The sleepy town of Virajpet was just waking up to their daily chores sans a few newspaper vendors and auto rickshaws. We walked towards the Private Bus stand around 1.5km away. On the way, I picked up a Malayala Manorama and so excited to read it after a long time. Megha and I debated if Malayalam or Kannada has jilebi look alike script. We pit stopped enroute to have a tea at a 'chayakada' and I was cross-questioned by a police man on why I was taking his picture. I was not. I was taking the picture of the bus stand with the fog in the background. Once I showed him the picture, he was ok. The linguistic advantage in Kodagu region is that you can speak either Malayalam or Kannada. Mix up both and you speak something which is close to the local language.
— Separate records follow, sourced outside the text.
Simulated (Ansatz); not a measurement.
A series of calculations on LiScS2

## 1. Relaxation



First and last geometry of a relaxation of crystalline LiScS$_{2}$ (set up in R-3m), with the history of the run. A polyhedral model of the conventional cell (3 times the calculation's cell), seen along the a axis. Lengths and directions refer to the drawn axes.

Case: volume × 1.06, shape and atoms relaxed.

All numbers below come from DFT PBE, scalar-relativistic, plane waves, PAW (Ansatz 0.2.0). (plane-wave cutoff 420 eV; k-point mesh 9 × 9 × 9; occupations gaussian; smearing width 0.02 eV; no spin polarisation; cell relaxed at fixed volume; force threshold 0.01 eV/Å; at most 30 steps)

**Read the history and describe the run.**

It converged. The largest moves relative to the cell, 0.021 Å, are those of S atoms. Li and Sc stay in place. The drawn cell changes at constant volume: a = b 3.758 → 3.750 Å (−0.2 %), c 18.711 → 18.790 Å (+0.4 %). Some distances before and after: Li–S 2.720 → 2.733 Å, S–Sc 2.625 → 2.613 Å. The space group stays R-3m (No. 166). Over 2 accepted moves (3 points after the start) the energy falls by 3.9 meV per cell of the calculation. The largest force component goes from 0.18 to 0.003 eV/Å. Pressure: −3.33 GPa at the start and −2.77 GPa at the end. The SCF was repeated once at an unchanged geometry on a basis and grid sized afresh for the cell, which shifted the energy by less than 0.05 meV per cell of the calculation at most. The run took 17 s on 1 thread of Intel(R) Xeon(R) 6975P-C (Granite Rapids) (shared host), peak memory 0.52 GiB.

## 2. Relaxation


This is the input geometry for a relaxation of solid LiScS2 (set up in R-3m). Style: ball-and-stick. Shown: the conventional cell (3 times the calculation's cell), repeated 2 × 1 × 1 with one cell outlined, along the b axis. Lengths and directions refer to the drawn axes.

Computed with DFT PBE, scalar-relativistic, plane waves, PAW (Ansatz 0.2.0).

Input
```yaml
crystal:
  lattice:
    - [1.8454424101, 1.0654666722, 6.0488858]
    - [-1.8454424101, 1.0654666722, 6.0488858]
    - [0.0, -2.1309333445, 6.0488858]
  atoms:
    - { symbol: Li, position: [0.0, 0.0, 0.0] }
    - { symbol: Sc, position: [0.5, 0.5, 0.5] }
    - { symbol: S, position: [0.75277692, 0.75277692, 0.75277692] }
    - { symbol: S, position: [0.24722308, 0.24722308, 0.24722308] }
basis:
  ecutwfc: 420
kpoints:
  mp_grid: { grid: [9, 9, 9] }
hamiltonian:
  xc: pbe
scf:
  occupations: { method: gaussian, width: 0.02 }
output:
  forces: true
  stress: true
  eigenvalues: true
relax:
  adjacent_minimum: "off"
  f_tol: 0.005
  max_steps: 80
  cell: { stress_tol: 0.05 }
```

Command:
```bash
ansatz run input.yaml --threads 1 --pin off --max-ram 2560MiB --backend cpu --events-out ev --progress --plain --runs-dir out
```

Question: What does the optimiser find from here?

The private bus 'Ganga' started at 6:50am after its morning ablutions -changing the tires and radiator check up. After 45min ride through the winding roads, we reached the destination -Kabbinakadu junction. Even if you are coming in you own vehicle, you need to park it at a nearby parking lot and board the 4-wheel drive jeep from Honey Valley estate, as the last 4km to the home stay is accessible by a 20 minute 4WD jeep ride or by walking for one hour. This ride was one of the bonus as Ganesh tackled the muddy and slippery jeep track by shifting through the 4WD gears. This reminded me of my trip from Chennai to Cochin towing a military jeep using another 4WD jeep through national highway.








Honey Valley is not a resort- it is run by Mr.Suresh Chengppa and his wife who settled here 28 years back. They have a sprawling coffee estate and you can stay in one of the rooms or huts catering to different budgets. Food is with a fixed vegetarian menu and if you are a carnivore, order in advance and those dishes will be served at your dining table.


Honey Valley has it's own hydro-electric turbine for electricity and bio-gas plant for cooking. Heating water for shower is done by solar and firewood. Many European backpackers come and enjoy the lush greenery and rains as Honey Valley is listed in Lonely Planet and other travel guides. Mr. Suresh is well-read and spoke Malayalam, Kannada, Hindi and English fluently. He has a vast collection of fiction and non-fiction books apart from National Geographic magazines. His calmness and grey hair spoke about his eventful past life and I was impressed at his 'been there done that' attitude. His son is currently travelling around the country and he called home from Kashmir two days back.


Route: Bangalore-Srirangapatna-Hunsur, Virajpet-Kabbinakad -235km; By bus: Bangalore-Virajpet (6hrs) Rs 500, Virajpet-Kabbinakau (45min) Rs 18.

Accommodation: The basic double rooms with shared toilets Rs 350, Double rooms with attached bathroom and geyser Rs 800, 4-bed room Rs 1200. Contact: 0822-238339, 200325, Email: honeyvalley_2000@yahoo.com, http://www.honeyvalleyindia.in/




After a sumptuous breakfast and piping hot coffee made out of freshly grounded coffee powder, we walked to a nearby waterfall taking directions from Mr. Suresh. A friendly dog was guiding us to the waterfall and you will hear other friendly dogs barking when you walk near the fenced boundaries of the coffee estates. After a relaxed 15min walk, we were at the bottom of a 25-feet waterfall with magnificent cascades hidden in the forest. It was not another crowded waterfall with drunk semi-nude men, but peaceful and calm where you can spend hours reflecting on life. We were back around lunch time and on the way back, I was attacked by 3 leeches. The insect-repellent was washed off my feet while walking in water. MAXO was very handy to get rid of the leech and applied turmeric powder at the bites to help blood clotting and as an antiseptic. After lunch, the rains gathered strength and we spent the afternoon gazing at the rains and listening to the clattering of heavy downpour on the Mangalore tiles.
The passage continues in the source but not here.